6 Persuasion Strategies To Help Others

Have you ever noticed that just about everything we do in our lives and the results we achieve revolve around our ability to persuade and influence others? From getting your four-year-old to put their toys away to getting someone you admire to go out with you, convincing someone to employ you, or simply getting your wife to leave the toilet seat, we are doing it all day.

Interestingly, it’s something we can’t avoid and is vital to our success, yet most people don’t want to discuss it. Many of us associate the concept of persuasion as something reserved for the call center or the car showroom when it’s a far nobler pursuit.

Persuasion is about getting others to do what you know is in their best interests, and once you’ve learned how to do so, you often get to benefit too. Here are some suggestions to help you become better at the art of persuasion.

1. Think in tweets

We are all subjected to thousands of demands for our attention every day. Many of us are overwhelmed with emails at home and work, text messages, media advertising, and constant demands from our colleagues, customers, and boss.

When you try to persuade anyone to do anything you know will serve them well, they will tune you out if you drown them with more “noise.” Your message has to be simple, clear, and compelling. Summarise what you have to say that will help them in the form of a mindfully crafted tweet.

For example, when people ask me why they should consider buying my book Hamster to Harmony, this is what I tell them, using the tweet approach:

“Some of us find ourselves wishing, hoping and dreaming for more. This book is for those who are tired of tiptoeing their way through life.”

2. Focus on the goal

If you persuade anyone to do anything, you must have a clear goal. That goal should contain how you want people to feel. You can talk all day long, but if the people you speak to don’t connect emotionally with your words, they are unlikely to act.

I once worked for a CEO who insisted on calling the entire team together at 8:30 AM every Monday for a three-hour meeting. His goal was to ensure that he understood everything that had happened in the business the previous week and that the team focused on the new week.

It was a clear goal, but it only made the executive team resent him and dread the Monday morning “inquisition.” Persuading him to switch to Monday afternoon for an hour satisfied his goal but in a way that left him feeling that he was building his executive team rather than alienating them.

3. Make it about them

In the above example, the CEO was a very exacting and anxious man who needed to feel in absolute control, and he needed to feel that at the very start of the week. There was no point in persuading him to change those meetings without understanding what he needed and how any change to his preferred start of the week would impact him.

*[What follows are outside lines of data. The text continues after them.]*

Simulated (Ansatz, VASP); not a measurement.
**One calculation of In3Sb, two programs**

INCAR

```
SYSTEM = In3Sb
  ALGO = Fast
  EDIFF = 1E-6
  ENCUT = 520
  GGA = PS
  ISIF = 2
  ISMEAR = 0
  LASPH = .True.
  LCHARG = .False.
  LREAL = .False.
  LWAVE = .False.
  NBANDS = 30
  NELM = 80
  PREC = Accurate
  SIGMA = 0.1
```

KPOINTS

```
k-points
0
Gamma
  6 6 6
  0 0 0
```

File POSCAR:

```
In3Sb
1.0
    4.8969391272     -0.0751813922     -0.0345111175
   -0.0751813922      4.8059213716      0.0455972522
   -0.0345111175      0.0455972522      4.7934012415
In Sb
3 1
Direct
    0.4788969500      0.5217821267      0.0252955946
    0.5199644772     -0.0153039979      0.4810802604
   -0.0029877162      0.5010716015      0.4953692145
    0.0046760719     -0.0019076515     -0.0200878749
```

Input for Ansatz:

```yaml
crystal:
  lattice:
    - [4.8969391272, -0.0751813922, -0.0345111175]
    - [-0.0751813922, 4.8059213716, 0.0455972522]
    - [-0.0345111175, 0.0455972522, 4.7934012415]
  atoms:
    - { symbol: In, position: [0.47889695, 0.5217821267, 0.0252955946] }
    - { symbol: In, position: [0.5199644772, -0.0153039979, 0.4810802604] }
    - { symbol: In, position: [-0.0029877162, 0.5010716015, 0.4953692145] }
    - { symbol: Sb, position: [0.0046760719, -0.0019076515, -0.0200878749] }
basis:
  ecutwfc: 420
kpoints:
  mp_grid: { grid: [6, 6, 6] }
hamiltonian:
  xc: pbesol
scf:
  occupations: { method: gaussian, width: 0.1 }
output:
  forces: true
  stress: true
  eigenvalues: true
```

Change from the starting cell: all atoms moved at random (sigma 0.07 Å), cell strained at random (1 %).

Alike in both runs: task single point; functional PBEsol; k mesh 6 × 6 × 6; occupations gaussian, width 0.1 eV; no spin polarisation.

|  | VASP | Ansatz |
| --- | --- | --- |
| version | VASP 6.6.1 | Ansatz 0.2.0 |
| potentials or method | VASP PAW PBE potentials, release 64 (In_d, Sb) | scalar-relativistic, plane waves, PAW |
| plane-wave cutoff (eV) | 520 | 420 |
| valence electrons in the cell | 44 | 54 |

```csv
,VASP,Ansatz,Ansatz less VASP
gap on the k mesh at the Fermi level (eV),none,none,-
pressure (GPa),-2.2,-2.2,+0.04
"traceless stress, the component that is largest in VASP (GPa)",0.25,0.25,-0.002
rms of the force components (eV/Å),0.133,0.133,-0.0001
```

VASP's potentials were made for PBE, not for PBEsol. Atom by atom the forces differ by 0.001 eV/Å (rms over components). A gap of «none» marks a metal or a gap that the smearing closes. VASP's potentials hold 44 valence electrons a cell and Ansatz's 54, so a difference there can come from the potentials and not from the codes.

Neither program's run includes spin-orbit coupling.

Once he understood the adverse impact of having such long, repetitive, and arduous meetings first thing on a Monday morning were having on his team, he was prepared to listen. More importantly, he was only persuaded to shift the discussion to a more reasonable time when he felt he would have even more control through a management team who were given the space to at least gather their thoughts.

4. Watch your language

Choose your words carefully to ensure that your audience not only understands your message but feels it makes a significant difference.

In the current American presidential election campaign, Donald Trump is trying to get people to vote for him by using words like:

“Nearly 180,000 illegal immigrants with criminal records, ordered deported from our country, are tonight roaming free to threaten peaceful citizens.”

Hillary Clinton has chosen to use words such as:

“We will not build a wall. Instead, we will build an economy where everyone who wants a good paying job can get one.”

Donald Trump appears to be trying to persuade his audience using the language of fear while, conversely, Hillary Clinton chooses words of hope.

5. Play nicely

Remember when you were a child and asked your mother if you could go outside to play with your friends? If she was like mine, you probably heard something like, “Yes, but play nicely.”

Those were powerful words from our mothers and evidence that she understood the keys to a life of connection, success, and happiness. She also understood that if you were “likable” enough, you could increase your chances of persuading anyone to do anything.

Playing nicely as adults and professionals are the same today as when we were small children. It involves smiling, listening carefully, being kind, generous, and paying compliments.

6. Share a vision

As I began my long, challenging journey to climb the corporate ladder over 30 years ago, my boss told me something I didn’t realize at the time would profoundly impact me personally and professionally. He said: “The only people who need to be motivated are the people who can’t see a future and it’s your job as their leader to help them to see a future.”

That one simple truth has always held great wisdom and power for me, and I believe it’s at the heart of persuasion and influence.

The idea of persuading anyone to do anything must not only be based on their best interest but also offer them a glimpse of the possibilities and opportunities available. If you can help someone to see and feel a brighter future, no matter how small your idea or suggestion, you are more likely to succeed.

I believe that if you embrace these six simple strategies, you will learn to master the art of persuasion. While you consider and practice these principles, please don’t follow the advice that some suggest as the means to persuade people to do things successfully.

1. Don’t create scarcity

Unless something is genuinely likely to become soon unavailable and you don’t want someone to miss out on the benefits of the opportunity, don’t pretend it’s scarce.

2. Don’t be overbearing

Healthy persistence is one thing, but nothing is worse than someone becoming a pest by repeatedly calling on you when you have already clarified your perspective.

3. Don’t give to get

Reciprocity, similar to persistence, is a principle that can persuade people to respond positively to you and act on your idea. That said, if you give something to someone with the sole objective of receiving something in return, that isn’t good practice and something I would avoid.

4. Don’t rush them

Have you ever noticed that a magician or stage hypnotist often tries to rush a participant to choose the first answer that pops into their mind? If you have, it’s worth knowing that they do that to increase the likelihood of you saying what they have already planted in your mind. When you are trying to persuade someone to do something genuinely in their best interests, there is rarely, if ever, a need to rush them.